There are lots of pressures I feel as a female sportsperson. As a woman, I think you're caught in a Catch 22 situation, where on the one hand you just want to be known for your performance and the athlete that you are. Yet at the same time, you have to work hard to gain any kind of visibility, and even to get any type of endorsement deal.
As female hockey players, we often have nothing more than a stick contract, which is usually a very small amount of money. So, to change that into something more professional, and to gain more media attention, you have to do things that athletes in other sports simply don't have to do. You have to do lots of photo shoots and media (which I actually enjoy!) - but at the same time you don't want it to take away from what you do on the field. Serena Williams has spoken powerfully about this balance and she's a fantastic ambassador for female sports stars everywhere. I find it interesting that she's the greatest female tennis player of all time, yet she's had to do things that the likes of Roger Federer haven't in order to gain that level of fame.

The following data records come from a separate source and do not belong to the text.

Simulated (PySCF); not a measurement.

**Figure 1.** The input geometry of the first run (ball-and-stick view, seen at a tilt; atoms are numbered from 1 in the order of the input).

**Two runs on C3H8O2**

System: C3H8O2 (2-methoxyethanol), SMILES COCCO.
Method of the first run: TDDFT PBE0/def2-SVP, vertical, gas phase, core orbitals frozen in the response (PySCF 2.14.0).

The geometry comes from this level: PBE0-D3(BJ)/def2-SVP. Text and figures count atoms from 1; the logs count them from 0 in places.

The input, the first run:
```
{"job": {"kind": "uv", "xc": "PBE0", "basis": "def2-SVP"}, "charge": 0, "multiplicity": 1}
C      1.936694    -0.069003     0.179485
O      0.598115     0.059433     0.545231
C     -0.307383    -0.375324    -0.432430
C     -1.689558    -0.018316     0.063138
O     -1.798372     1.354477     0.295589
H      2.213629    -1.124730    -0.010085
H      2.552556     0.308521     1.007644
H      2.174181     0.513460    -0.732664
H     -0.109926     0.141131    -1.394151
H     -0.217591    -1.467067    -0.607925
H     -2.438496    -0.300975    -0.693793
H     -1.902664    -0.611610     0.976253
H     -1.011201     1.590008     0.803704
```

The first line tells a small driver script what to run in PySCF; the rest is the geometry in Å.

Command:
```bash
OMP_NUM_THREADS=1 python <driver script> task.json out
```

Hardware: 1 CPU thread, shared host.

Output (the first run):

I try to use the media as a tool to drive the profile of my sport. If we want hockey to be seen as professional - if we want to compete for better TV broadcasting rights and more newspaper articles - then we have to work with the media to get the best for us, as well as the best for them.
However, during the Olympics my teammates and I decided as a squad that we were going to come off social media altogether until the end of the tournament. That was a massive decision because we are all very active on social media and because it's such an important part of engaging with fans. But we had a conversation as a group about the dangers of social media and the negative impact it can have. For example, some of my teammates have had comments online about how they look in a skirt, or commenting on their body shape. We weren't prepared for that, and nobody should have to deal with that.
If something like that knocks one person on the team, it affects the whole team. Our coach spoke passionately about the power of social media, and said that the best way to build our reputation was to focus everything on winning medals - not on curating an online fan base. Of course, we love tweeting and posting on Instagram, and we love interacting with fans and sponsors - but it's important to know when to switch on and when to switch off. Our gold medals show that the approach was the right one!
But it's vital to engage with fans in person too - not just online. I've absolutely loved going into schools and talking about my background, what I was like when I was their age, and giving them the opportunity to ask me any questions. Kids can be quite unfiltered in their questioning so they often ask me anything!
I also believe that as female sports stars we have a responsibility to speak out about causes or issues that are important to us. We should use our profiles to fight for what we believe in, even if it's just being a role model for others to follow. When I married my partner Helen (a fellow GB Hockey player) we didn't seek to publicise it, but just by being a same-sex married couple in an Olympic winning team our wedding really got people talking about LGBT causes in sport. I firmly believe that the more we can talk openly about issues and problems in our society, the better a culture we can create.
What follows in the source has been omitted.